Question

People of the village want to construct a road nearest to a circular village Rampur. The road cannot pass through the village. But the people want the road to be at the shortest distance from the centre of the village.
i) Which road will be the nearest to the centre of the village.
ii) If the road starts from point O which is outside the circular village and touch the boundary of the circular village at point A such that OA = 20 cm. If the straight distance of the point O from the centre of the village C is 25 cm, then find the shortest distance of the road from the centre of the village.

Answer 1

Hint: In this question, we will use the property of circle and tangent to find the nearest road and then use Pythagoras theorem to find the shortest distance to the road from the centre of the village.
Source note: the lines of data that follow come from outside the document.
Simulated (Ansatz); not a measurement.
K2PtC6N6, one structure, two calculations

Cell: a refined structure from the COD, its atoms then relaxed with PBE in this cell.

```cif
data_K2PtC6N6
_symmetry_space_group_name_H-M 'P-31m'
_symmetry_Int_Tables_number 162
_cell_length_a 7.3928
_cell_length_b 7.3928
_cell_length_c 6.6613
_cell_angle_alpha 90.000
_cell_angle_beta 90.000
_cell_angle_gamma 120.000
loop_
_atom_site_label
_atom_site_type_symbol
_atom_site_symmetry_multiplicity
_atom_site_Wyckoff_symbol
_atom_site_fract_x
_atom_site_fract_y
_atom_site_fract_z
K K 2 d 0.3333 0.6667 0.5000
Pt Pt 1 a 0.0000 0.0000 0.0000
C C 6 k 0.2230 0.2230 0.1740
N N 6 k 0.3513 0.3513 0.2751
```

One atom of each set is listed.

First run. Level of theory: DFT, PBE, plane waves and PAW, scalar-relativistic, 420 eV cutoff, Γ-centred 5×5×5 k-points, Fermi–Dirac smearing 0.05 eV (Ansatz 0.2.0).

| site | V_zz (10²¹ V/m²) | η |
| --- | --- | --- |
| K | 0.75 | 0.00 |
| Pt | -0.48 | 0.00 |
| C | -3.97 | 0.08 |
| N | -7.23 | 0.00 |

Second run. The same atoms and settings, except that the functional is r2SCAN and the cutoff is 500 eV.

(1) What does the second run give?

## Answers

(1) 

Complete step by step answer:

i) According to the given question, the village Rampur is circular in shape. People of the village want to construct a road which is nearest to the circle. But this road should not pass through the village. So, the possible road will be that line to the circle which must be nearest but not cut the circle. So, this line will just touch the circle. Hence the road will be tangent to the circle which will be at the distance of radius from the centre of the circle.
ii) As given in question, C is the centre of the village. O is the starting point of the road which is constructed to the circle. Now, this road meets the village at the point A. Therefore, A is the point of contact of tangent to the circle.
Also, we are given that,
OA = 20 cm and AC = 25 cm.

Now, we know that the tangent of the circle makes angle ${{90}^{\circ }}$ with the radius of the circle.
Therefore, triangle OAC will be a right-angle triangle, right angled at A.
So, applying Pythagoras theorem here, we get,
 $\text{A}{{\text{O}}^{\text{2}}}\text{+A}{{\text{C}}^{\text{2}}}\text{=O}{{\text{C}}^{\text{2}}}$
Putting values of AO and OC, we get,
${{\left( \text{20cm} \right)}^{\text{2}}}\text{+A}{{\text{C}}^{\text{2}}}\text{=}{{\left( \text{25cm} \right)}^{\text{2}}}$
Subtracting ${{\left( \text{20cm} \right)}^{\text{2}}}$ from both sides of the equation, we get,
$\begin{align}
  & \text{A}{{\text{C}}^{\text{2}}}\text{=}{{\left( \text{25cm} \right)}^{\text{2}}}-{{\left( \text{20cm} \right)}^{\text{2}}} \\
 & =\left( {{25}^{2}}-{{20}^{2}} \right)\text{c}{{\text{m}}^{\text{2}}} \\
\end{align}$
Writing the values of square terms, we get,
$\begin{align}
  & \text{A}{{\text{C}}^{\text{2}}}\text{=}\left( \text{625-400} \right)\text{c}{{\text{m}}^{\text{2}}} \\
 & \Rightarrow \text{A}{{\text{C}}^{2}}\text{=225c}{{\text{m}}^{\text{2}}} \\
\end{align}$
Taking square root on both sides of the equation, we get,
$\begin{align}
  & \sqrt{\text{A}{{\text{C}}^{\text{2}}}}\text{=}\sqrt{\text{225c}{{\text{m}}^{\text{2}}}} \\
 & \Rightarrow \text{AC=15cm} \\
\end{align}$
Therefore, the shortest distance to the road from the centre of the village, that is the radius of the village is 15 cm.

Note: In this type of question, when tangent from exterior point, line from centre to exterior point and radius of a circle form a triangle, where two of the lengths are known, then we always use Pythagoras theorem to find the third length.